Bob Crawford first met the Avett brothers in a parking lot. The brothers—Scott and Seth Avett—had arranged the impromptu audition through a mutual friend.
“It was a Sunday night audition,” Crawford recently recalled. “They showed up in a gold Ford Taurus and me in my truck, we all got out with our instruments, played and went our separate ways.”
It was a while before the bassist heard back from the brothers. When they did catch up with him, Crawford jumped on board and The Avett Brothers emerged as a trio in 2000.
Hailing from North Carolina, the Avett Brothers produce a rich tapestry of sound. The band’s music pulls from various genres—folk, rock’n’roll, bluegrass, country and ragtime. The trio is joined by touring members Joe Kwon, on cello, and Jacob Edwards on drums.
The Avett Brothers will bring their show to the Wharf Amphitheater in Orange Beach, Ala., March 16. The band will be exploring their six-album catalogue, including their most recent work—“I and Love and You”—produced by auditory-guru Rick Rubin.
“Initially it was very surreal, he has his own folklore, an island unto himself,” Crawford said of the experience working with Rubin. “Then we became more comfortable, we still see him as a legend, he is a smart producer, a thinker, a hearer of music. He is focused period. He pays attention to all the small parts of the work and the whole, all at once. We were fortunate to be in a position to work with him.”

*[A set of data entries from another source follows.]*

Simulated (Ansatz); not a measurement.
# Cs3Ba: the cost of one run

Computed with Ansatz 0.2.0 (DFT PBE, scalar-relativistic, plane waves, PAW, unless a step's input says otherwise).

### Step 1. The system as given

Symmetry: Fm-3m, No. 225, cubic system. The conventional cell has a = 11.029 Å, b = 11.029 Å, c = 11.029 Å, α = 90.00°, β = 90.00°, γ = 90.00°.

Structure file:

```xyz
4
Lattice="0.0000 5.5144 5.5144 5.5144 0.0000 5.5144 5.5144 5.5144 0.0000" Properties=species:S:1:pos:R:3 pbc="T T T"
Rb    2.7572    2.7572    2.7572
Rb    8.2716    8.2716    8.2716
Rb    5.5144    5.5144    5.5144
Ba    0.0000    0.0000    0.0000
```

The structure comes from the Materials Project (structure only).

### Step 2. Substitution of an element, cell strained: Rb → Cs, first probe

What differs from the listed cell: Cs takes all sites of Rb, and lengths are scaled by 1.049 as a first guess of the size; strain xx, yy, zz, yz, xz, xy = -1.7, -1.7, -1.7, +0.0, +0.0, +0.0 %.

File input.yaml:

In the early days, it was more humble. Everything was do-it-yourself.
“We booked gigs, Seth had a CD duplicator (not sure those even exist anymore), and he would make the CDs, cut out the covers with an X-ACTO knife and sell them out of an old suitcase,” Crawford recalled.
When he first joined up with the Avetts, Crawford was about ready to trade in the life of a working musician for something more quite and calm. He was tiring of the scene.
“I had been in other bands,” he said. “I was ready to settle down at the time. I was entering grad school in music theory, I thought I would be a music theory professor somewhere, not enter the rat race band world.”
The jack-of-all-trades aspect of a small-time outfit was burning Crawford out. But the Avett Brothers was different—this group seemed to meld nicely both on and off the stage, able to juggle the required tasks comfortably among themselves.
“When you are a local band one person does everything, books gigs, makes flyers, posts the bills, handles the money and finds practice space,” Crawford said. “Now there were three people making that guy. We were focused on music and making music. We went on a three week tour and it was very successful—we learned to work together.”
It was during this tour that they decided to apply for an appearance at the National Association for Campus Activities, NACA. They had a chance to play for student unions all over the states. There was a category for a roving artist—which could be anything from a musician to a fire thrower—who would be a showcase act. They won the contest, and headed off for a summer tour.
“The stars aligned on that tour,” Crawford said. “Playing all those college shows was great exposure. We met up with Dolphus Ramseur, owner of Ramseur Records out of North Carolina. We only knew so much about the music business. He put in the legwork and helped us get a showcase in Nashville. He planted the seed and helped us grow on a path.”
Did Crawford know whether or not he’d stay on that path?
“I wasn’t sure,” he said. “It is not easy to travel and share a close confined space. Being that close is an unnatural state.”
However, Crawford and the brothers have learned to harmonize, and not just musically.
“We played off our strengths and weaknesses,” he said. “To have survived this long gives us a sense of accomplishment, we have grown as a family.”
While the Avett Brothers have certainly grown—they no longer have to sell albums from a suitcase—the band maintains a tight operation.
“Other bands have an 18-wheeler and a bus. We have one bus with a trailer,” Crawford said. “We run smart. Yes, we have added on some other people but as we grow we will grow smart.”
Later this year, the Avett Brothers will release a seventh album—again, the band worked with Rubin on the effort. Crawford said he likes to listen the band’s new recordings in the comfort of his truck.
“I usually listen to it twice then put it away,” the bassist explained. “I listen to it on the CD player in my 1998 Toyota Tacoma—oh and my CD player is plugged into my cigarette lighter—then I put on some Thelonious Monk.”
WHEN: 8 p.m. Friday, March 16
WHERE: Amphitheater at The Wharf, 23101 Canal Rd., Orange Beach, Ala.